As anticipated, the U.S. Federal Reserve cut its benchmark interest rate Wednesday, the first such a cut in over a decade. The move is intended to balance mounting economic uncertainties and the Fed indicated that it is ready to do more if warning lights continue to flash. There remains, however, the danger that the Fed — like central banks elsewhere around the world — is losing ammunition that it will need if a real crisis occurs.
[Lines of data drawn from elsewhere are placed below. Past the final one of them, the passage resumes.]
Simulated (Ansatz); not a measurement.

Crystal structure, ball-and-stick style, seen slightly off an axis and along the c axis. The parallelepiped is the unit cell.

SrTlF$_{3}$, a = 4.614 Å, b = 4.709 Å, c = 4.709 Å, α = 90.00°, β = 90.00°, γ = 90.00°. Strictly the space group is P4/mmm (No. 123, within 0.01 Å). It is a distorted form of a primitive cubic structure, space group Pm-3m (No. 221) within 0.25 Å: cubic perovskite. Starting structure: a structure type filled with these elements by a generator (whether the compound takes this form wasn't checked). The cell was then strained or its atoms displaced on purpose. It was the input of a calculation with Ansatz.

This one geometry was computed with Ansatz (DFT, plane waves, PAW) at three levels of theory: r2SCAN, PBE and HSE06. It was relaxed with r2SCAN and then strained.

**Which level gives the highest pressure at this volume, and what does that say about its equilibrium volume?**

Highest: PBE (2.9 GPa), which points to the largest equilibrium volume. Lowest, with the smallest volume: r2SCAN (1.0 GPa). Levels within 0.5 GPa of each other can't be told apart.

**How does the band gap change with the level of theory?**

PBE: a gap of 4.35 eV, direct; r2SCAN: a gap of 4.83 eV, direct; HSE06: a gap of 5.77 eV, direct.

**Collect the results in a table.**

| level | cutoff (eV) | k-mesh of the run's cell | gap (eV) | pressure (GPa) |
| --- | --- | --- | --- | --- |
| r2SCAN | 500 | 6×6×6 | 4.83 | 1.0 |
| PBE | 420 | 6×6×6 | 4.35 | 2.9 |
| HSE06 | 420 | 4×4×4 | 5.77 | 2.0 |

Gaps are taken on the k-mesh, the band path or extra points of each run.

The U.S. Federal Open Market Committee (FMOC), the official name of the 10-member group that sets interest rates, dropped its key interest rate by 0.25 point — to 2.25 percent — the first reduction since December 2008, when the world was in the grip of a financial crisis. The Fed also announced that it would end its program to divest itself of the $3.8 trillion in financial assets — Treasury bonds and mortgage-backed securities — that it had acquired in the aftermath of the crisis to provide liquidity to the economy and keep interest rates low. That effort was originally scheduled to end in two months; its termination is another means to ease pressure on the economy.
In a statement announcing the decision, the Fed justified the move by noting "uncertainties," in particular "the implications of global developments for the economic outlook as well as muted inflation pressures." In a news conference after the decision was announced, Federal Reserve Chairman Jeremy Powell blamed "weak global growth" and "trade policy" for what is generally considered an insurance measure.